The Horsesheo Prior

Huokai Wu1, , Hao Hu2

1 Mathematics and Statistics,University of Saskatchewan,Canada; 2 Mathematics and Statistics,University of Saskatchewan,Canada

Objectives

  1. Introduce the Horseshoe Prior.
  2. Introduce two close cousins: Laplacian and Student-t
  3. How can those parameter influence each of the PDFs.

The Probability Density Functions

1. Student-t distribution


(i). Probability density function:

\(f(t)=\frac{\Gamma(\frac{\nu+1}{2})}{\sqrt{\nu\pi}\Gamma(\frac{\nu}{2})}(1+\frac{t^2}{\nu})^{-\frac{\nu+1}{2}}\).

where \(\nu\) is the number of degrees of freedom and \(\Gamma\) is the gamma function.

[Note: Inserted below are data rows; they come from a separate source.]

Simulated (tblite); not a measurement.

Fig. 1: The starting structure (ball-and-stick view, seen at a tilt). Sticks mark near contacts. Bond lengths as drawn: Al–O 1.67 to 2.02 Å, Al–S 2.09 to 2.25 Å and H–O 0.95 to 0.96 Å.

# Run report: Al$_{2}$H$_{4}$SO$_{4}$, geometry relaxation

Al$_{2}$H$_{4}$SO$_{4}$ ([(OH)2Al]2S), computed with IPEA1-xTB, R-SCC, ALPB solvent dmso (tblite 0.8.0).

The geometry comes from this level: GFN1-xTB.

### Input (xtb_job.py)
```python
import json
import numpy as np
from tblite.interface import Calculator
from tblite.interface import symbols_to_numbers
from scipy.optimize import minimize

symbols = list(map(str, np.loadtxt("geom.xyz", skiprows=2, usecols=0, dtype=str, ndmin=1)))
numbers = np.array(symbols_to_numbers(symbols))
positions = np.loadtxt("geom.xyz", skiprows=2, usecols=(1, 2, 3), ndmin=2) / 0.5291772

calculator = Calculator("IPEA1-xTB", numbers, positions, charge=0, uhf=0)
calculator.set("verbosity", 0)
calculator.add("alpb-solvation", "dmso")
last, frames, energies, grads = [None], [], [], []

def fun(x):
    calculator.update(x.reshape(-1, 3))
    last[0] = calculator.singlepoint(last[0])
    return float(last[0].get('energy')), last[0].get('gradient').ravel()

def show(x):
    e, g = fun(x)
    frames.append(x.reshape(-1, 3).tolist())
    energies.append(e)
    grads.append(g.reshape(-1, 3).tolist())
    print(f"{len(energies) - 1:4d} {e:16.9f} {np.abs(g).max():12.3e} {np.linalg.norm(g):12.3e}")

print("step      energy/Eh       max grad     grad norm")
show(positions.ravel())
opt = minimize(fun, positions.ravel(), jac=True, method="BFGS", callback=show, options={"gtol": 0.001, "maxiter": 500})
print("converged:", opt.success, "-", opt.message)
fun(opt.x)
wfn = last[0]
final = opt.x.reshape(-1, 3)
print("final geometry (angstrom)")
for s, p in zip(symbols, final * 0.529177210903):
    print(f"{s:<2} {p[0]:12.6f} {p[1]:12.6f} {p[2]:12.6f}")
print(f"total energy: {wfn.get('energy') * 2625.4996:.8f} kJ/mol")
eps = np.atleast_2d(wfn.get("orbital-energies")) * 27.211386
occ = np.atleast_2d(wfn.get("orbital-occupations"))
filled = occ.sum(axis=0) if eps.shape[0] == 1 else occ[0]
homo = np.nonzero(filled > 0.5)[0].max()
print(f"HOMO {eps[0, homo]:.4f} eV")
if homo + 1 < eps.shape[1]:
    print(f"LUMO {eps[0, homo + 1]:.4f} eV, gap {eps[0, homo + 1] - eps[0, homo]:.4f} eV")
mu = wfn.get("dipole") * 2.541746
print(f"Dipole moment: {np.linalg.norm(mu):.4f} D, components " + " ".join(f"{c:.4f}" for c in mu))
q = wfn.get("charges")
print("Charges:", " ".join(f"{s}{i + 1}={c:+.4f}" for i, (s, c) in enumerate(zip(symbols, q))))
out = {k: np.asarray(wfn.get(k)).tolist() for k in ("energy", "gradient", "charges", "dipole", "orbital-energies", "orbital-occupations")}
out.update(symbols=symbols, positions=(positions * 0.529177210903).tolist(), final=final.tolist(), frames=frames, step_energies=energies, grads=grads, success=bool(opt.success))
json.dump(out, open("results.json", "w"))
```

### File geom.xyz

ii). For \(\nu>1\) even, \(\frac{\Gamma(\frac{\nu+1}{2})}{\sqrt{\nu\pi}\Gamma(\frac{\nu}{2})}=\frac{(\nu-1)(\nu-3)...5\times3}{2\sqrt{\nu}(\nu-2)(\nu-4)...4\times2}\)

For \(\nu>1\) odd, \(\frac{\Gamma(\frac{\nu+1}{2})}{\sqrt{\nu\pi}\Gamma(\frac{\nu}{2})}=\frac{(\nu-1)(\nu-3)...4\times2}{\pi\sqrt{\nu}(\nu-2)(\nu-4)...5\times3}\)

2. Half Cauchy:


The half Cauchy distribution (HC) is derived from the standard Cauchy distribution by folding the curve on the origin so that only positive values can be observed, and its pdf:
\(f(x)=\frac{2}{\pi}\frac{1}{1+x^2}\), \(x>0\)

Notes: The probability density function of standard Cauchy distribution is:
\(f(x;x_0,\gamma)=\frac{1}{\pi\gamma}[\frac{\gamma^2}{(x-x_0)^2+\gamma^2}]\).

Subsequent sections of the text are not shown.